No sign that 'fat finger' triggered stock plunge
Federal regulators haven't found evidence yet of a so-called "fat finger" that may have triggered last week's rapid stock-market plunge as they sift through "voluminous" records for millions of trades to pinpoint the cause, Securities and Exchange Commission Chairwoman Mary Schapiro said Tuesday in written congressional testimony.
Los Angeles Times
WASHINGTON — Federal regulators haven't found evidence yet of a so-called "fat finger" that may have triggered last week's rapid stock-market plunge as they sift through "voluminous" records for millions of trades to pinpoint the cause, Securities and Exchange Commission Chairwoman Mary Schapiro said Tuesday in written congressional testimony.
Regulators are making "substantial progress," Schapiro said, but pointed out it took several months to identify what caused a major market crash in 1987.

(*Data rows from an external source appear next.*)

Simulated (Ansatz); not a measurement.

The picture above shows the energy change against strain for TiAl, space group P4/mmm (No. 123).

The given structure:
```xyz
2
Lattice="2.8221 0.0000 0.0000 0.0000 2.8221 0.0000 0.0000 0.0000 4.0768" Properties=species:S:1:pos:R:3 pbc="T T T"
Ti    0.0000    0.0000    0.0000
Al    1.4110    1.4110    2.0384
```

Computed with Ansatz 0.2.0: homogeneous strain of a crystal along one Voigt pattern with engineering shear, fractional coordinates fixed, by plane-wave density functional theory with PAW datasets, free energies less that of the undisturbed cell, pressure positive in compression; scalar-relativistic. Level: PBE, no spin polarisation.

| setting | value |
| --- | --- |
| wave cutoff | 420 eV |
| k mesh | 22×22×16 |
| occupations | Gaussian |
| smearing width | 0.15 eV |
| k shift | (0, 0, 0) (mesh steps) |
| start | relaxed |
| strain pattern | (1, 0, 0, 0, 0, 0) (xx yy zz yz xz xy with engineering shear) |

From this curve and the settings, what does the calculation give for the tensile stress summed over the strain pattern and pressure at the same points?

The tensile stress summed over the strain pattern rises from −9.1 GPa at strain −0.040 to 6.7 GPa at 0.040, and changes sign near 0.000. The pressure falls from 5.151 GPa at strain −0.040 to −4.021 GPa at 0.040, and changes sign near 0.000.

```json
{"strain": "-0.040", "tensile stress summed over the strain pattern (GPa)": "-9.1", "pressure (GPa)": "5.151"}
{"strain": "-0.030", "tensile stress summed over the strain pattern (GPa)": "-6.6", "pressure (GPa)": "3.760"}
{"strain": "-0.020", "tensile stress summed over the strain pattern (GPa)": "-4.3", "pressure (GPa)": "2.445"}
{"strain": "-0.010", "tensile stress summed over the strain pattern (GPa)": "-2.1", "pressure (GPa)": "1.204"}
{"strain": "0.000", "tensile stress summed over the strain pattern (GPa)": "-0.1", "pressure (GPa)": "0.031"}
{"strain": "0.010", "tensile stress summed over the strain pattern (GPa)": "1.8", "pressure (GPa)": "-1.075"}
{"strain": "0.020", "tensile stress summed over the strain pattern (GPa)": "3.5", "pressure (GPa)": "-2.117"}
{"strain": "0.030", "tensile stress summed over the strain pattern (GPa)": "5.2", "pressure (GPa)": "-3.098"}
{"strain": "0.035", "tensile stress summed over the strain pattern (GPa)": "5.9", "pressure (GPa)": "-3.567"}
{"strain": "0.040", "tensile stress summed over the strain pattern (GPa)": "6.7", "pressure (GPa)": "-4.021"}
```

There were 17 million trades in stocks and equities from 2 to 3 p.m. EDT on Thursday, during which the Dow Jones industrial average plunged more than 700 points in 15 minutes.
"At this point, we are unable to point to a single event which could be the sole cause," Schapiro said to the House capital-markets subcommittee, which called an emergency hearing to analyze the "flash crash."
The Commodity Futures Trading Commission is working with the SEC on the investigation.
Schapiro said the two agencies have found no fat-finger error, one in which a trader improperly entered an order for billions of shares rather than millions of shares, but said they could not yet "definitely rule that possibility out."
There also does not appear to have been any unusual trading in Procter & Gamble stock that triggered the plunge, another speculated cause.
In addition, Schapiro said, regulators have found nothing to indicate a hacker or terrorist group caused the problem.
"Ultimately, we may learn that the extraordinary disruption in trading, however it may have been triggered, was the result of a confluence of events which, taken together, exacerbated what already had been a down day and led to an extraordinarily steep price drop and recovery," Schapiro said.
Schapiro said the investigation is looking at the impact of the different practices of stock exchanges in dealing with major price swings.
Monday, she met with the heads of the New York Stock Exchange, Nasdaq and four other exchanges, and they agreed in principle to strengthen circuit-breaker mechanisms that halt trading during market nose-dives.
The NYSE put circuit breakers in place after the 1987 market crash. But Thursday's drop of about 9 percent did not trigger the thresholds, which require at least a 10 percent drop in the Dow average, depending on the time of day.
The agreement Monday calls for a lower threshold, tying the mechanism to the Standard & Poor's 500 index, and halting trading across all markets, Eric Noll, Nasdaq's executive vice president, told the subcommittee in his written testimony.
A drop of 5 percent would trigger a 15-minute trading halt, a 10 percent drop would halt trading for an hour and a 20 percent drop would stop trading for the rest of the day. Noll did not mention any triggers based on the time of the drops.
Noll and Larry Leibowitz, the NYSE's chief operating officer, said they supported more coordinated actions across markets to halt trading in the case of rapid declines.
"We believe that it may be prudent to revisit the levels of marketwide circuit breakers and consider tightening their levels, given the rapidity with which significant market movements can occur," Leibowitz said.
Leibowitz also called for consolidating trading data from all exchanges in a central location so regulators have an easier time reviewing "extraordinary trading events." He said the SEC was developing such a proposal.
"The markets failed many investors on May 6," Schapiro said, "and I am committed to finding effective solutions in the very near term."